From: Wu Fengguang <fengguang.wu@intel.com>
To: Nick Piggin <npiggin@suse.de>
Cc: Andi Kleen <andi@firstfloor.org>,
"hugh@veritas.com" <hugh@veritas.com>,
"riel@redhat.com" <riel@redhat.com>,
"akpm@linux-foundation.org" <akpm@linux-foundation.org>,
"chris.mason@oracle.com" <chris.mason@oracle.com>,
"linux-kernel@vger.kernel.org" <linux-kernel@vger.kernel.org>,
"linux-mm@kvack.org" <linux-mm@kvack.org>
Subject: Re: [PATCH] [13/16] HWPOISON: The high level memory error handler in the VM v3
Date: Tue, 2 Jun 2009 21:30:19 +0800 [thread overview]
Message-ID: <20090602133019.GC20462@localhost> (raw)

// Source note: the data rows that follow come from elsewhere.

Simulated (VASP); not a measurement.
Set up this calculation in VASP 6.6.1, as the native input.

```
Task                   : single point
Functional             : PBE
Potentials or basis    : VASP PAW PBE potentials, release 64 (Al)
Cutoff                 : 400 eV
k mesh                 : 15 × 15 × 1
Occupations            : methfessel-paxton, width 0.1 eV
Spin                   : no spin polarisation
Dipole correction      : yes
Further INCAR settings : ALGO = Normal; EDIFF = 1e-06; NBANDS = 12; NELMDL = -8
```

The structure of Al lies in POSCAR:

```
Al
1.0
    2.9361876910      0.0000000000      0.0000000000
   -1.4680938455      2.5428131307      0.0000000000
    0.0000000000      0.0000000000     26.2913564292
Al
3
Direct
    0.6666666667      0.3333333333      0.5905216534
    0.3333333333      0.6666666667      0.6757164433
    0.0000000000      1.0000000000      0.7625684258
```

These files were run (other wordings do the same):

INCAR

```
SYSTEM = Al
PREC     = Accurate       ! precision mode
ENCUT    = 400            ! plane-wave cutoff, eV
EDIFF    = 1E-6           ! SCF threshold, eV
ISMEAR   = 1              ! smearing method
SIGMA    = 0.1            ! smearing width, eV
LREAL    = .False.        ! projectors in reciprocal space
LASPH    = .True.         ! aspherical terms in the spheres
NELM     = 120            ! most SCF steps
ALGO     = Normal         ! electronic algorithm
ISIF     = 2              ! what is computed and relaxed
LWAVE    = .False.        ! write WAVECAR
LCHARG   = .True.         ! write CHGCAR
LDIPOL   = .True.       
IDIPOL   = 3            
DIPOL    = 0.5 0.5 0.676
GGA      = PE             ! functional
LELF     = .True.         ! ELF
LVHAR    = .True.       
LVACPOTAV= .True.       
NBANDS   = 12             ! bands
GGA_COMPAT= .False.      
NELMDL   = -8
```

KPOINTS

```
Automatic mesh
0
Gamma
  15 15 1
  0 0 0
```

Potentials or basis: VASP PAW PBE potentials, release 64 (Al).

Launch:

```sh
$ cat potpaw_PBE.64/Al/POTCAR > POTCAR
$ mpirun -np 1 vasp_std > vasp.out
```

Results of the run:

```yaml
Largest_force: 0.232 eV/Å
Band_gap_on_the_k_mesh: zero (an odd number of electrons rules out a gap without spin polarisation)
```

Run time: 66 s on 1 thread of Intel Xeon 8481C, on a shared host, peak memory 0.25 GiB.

In-Reply-To: <20090602123720.GF1392@wotan.suse.de>
On Tue, Jun 02, 2009 at 08:37:20PM +0800, Nick Piggin wrote:
> On Tue, Jun 02, 2009 at 02:34:50PM +0200, Andi Kleen wrote:
> > On Tue, Jun 02, 2009 at 02:10:31PM +0200, Nick Piggin wrote:
> > > > It's not, there are various differences (like the reference count)
> > >
> > > No. If there are, then it *really* needs better documentation. I
> > > don't think there are, though.
> >
> > Better documentation on what? You want a detailed listing in a comment
> > how it is different from truncate?
> >
> > To be honest I have some doubts of the usefulness of such a comment
> > (why stop at truncate and not list the differences to every other
> > page cache operation? @) but if you're insist (do you?) I can add one.
>
> Because I don't see any difference (see my previous patch). I
> still don't know what it is supposed to be doing differently.
> So if you reinvent your own that looks close enough to truncate
> to warrant a comment to say /* this is close to truncate but
> not quite */, then yes I insist that you say exactly why it is
> not quite like truncate ;)
The truncate topic goes boring. EIO is more interesting and imminent, hehe.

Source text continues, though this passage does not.